Kids Back on Track campaign
KIDS across Australia grew up watching Benita Collings on Play School, but behind the scenes she was quietly helping troubled youths turn their lives around.
For more than 20 years, Ms Collings has been training Youth Insearch leaders and attending the youth support program’s camps.
In that time, she’s witnessed thousands of broken young people turn their lives around.
She recalls meeting a 14-year-old boy on her very first Youth Insearch camp.
“He came up to me and said ‘hello, my name is Heath Ducker, I’m here to show you around for the weekend’ – I get teary every time I think about,” Ms Collings said.
Mr Ducker is now heading up Youth Insearch, fighting to get the government to reinstate funding for the program that saved his life.
Ms Collings said Mr Ducker was only one of the 30,000 people the program has helped during its 30 year history.
“At my first camp, I spent half time crying after listening to the stories of the people there,” she said.
“I don’t cry anymore, outwardly anyway, but when you hear some of these stories, you think ‘how are you still alive, how have you managed to survive?’”
When she can make it the camps, Ms Collings often reads everyone a bed time story after a long day of intensive sessions, “to give them an experience they possibly never had before”.
A talented actor, Ms Collings is also a corporate trainer, and every year she trains the next wave of Youth Insearch leaders, many of who are graduates of the program eager to use their experience to help others.
“I am blown away in the leadership training, because I’ve seen where most of them have come from,” she said.
Ms Collings urged the government to give the charity the $400,000 a year it was asking for.

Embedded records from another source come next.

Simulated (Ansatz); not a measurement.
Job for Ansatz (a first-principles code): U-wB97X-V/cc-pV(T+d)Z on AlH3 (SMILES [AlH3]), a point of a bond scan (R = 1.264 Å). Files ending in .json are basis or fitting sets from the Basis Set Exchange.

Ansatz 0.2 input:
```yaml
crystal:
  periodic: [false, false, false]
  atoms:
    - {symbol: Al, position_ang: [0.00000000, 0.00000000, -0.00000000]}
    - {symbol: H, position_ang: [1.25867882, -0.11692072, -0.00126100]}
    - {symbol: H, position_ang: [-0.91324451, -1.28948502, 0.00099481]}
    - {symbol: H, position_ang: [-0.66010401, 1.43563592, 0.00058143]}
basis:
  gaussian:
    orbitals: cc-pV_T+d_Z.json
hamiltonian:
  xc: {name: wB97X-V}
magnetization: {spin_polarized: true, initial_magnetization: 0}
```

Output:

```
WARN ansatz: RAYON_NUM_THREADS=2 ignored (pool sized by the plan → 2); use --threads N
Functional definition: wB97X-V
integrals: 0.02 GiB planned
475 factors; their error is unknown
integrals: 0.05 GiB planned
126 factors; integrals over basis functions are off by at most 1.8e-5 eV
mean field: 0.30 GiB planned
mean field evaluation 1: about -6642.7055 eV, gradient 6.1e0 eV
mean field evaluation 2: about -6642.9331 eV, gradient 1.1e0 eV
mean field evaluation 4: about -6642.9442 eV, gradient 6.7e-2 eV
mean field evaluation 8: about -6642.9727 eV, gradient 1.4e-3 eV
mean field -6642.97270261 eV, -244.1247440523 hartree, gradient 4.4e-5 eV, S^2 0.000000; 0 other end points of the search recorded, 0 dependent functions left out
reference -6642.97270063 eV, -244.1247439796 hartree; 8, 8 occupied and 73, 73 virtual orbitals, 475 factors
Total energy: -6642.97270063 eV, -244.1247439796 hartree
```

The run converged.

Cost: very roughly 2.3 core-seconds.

“It really is a ludicrously small amount in the grand scheme of things and it is so worthwhile to get these young people back on track,” she said. Ms Collings pointed to the recent Productivity Commission report, which found on average it costs nearly $500,000 to keep a juvenile in detention for a year.
“Do they realise how much it cost to keep a young person in prison compared to putting them through a weekend workshop?” she said.
“It just doesn’t make sense. Surely it is worthwhile to support young people to live happy and productive lives.”